Improvements in computing and network technologies, digital data capture, and data mining techniques are enabling research methods that are highly collaborative, network-based, and data-intensive. These methods challenge existing scholarly communication mechanisms, which are largely based on physical (paper, ink, and voice) rather than digital technologies.
One major challenge to the existing system is the change in the nature of the unit of scholarly communication. In the established scholarly communication system, the dominant communication units are journals and their contained articles. This established system generally fails to deal with other types of research results in the sciences and humanities, including datasets, simulations, software, dynamic knowledge representations, annotations, and aggregates thereof, all of which should be considered units of scholarly communication.1
Another challenge is the increasing importance of machine agents (e.g., web crawlers, data mining applications) as consumers of scholarly materials. The established system by and large targets human consumers. However, all communication units (including the journal publications) should be available as source materials for machine-based applications that mine, interpret, and visualize these materials to generate new units of communication and new knowledge.
Yet another challenge to the existing system lies in the changing nature of the social activity that is scholarly communication. Increasingly, this social activity extends beyond traditional journals and conference proceedings, and even beyond more recent phenomena such as preprint systems, institutional repositories, and dataset repositories. It now includes less formal and more dynamic communication such as blogging. Scholarly communication is suddenly all over the web, both in traditional publication portals and in new social networking venues, and is interlinked with the broader social network of the web. Dealing adequately with this communication revolution requires fundamental changes in the scholarly communication system.

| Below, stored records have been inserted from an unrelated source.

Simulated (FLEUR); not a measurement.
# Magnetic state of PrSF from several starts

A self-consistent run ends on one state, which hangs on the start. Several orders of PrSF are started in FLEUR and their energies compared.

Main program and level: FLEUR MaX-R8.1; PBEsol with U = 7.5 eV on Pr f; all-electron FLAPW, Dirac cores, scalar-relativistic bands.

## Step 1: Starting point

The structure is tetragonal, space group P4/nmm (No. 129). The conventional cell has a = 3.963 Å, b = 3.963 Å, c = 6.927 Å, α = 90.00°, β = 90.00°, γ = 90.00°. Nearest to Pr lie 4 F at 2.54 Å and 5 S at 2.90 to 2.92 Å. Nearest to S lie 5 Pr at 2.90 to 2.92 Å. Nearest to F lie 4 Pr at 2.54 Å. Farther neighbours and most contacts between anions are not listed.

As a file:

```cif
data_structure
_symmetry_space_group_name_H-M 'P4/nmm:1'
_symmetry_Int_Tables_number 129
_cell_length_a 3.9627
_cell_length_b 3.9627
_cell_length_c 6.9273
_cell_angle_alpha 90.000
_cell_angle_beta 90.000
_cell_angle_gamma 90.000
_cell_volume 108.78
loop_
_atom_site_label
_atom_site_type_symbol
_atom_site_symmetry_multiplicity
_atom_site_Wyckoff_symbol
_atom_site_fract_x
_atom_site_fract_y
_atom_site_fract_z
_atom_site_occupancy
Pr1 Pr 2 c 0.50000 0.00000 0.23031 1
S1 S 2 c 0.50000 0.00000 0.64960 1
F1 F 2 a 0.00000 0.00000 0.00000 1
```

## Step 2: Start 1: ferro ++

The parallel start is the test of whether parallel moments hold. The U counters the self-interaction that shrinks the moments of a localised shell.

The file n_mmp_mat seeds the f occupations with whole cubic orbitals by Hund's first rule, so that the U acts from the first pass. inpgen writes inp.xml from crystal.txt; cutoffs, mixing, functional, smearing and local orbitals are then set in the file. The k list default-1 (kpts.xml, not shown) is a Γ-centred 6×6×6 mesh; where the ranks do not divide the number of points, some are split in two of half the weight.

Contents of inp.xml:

Many of the required changes in response to these challenges are of a socio-cultural nature and relate directly to the question of what constitutes the scholarly record in this new environment. This raises the fundamental issue of how the crucial functions of scholarly communication 2 – registration, certification, awareness, archiving, rewarding – should be re-implemented in the new context. The solutions to these socio-cultural questions rely in part on the development of basic technical infrastructure to support an innately digital scholarly communication system.
This paper describes the work of the Object Re-Use and Exchange (ORE) project of the Open Archives Initiative (OAI) to develop one component of this new infrastructure in order to support the revolutionized scholarly communication paradigm – standards to facilitate discovery, use and re-use of new types of compound scholarly communication units by networked services and applications. Compound units are aggregations of distinct information units that, when combined, form a logical whole. Some examples of these are a digitized book that is an aggregation of chapters, where each chapter is an aggregation of scanned pages, and a scholarly publication that is an aggregation of text and supporting materials such as datasets, software tools, and video recordings of an experiment. The ORE work aims to develop mechanisms for representing and referencing compound information units in a machine-readable manner that is independent of both the actual content of the information unit and nature of the re-using application.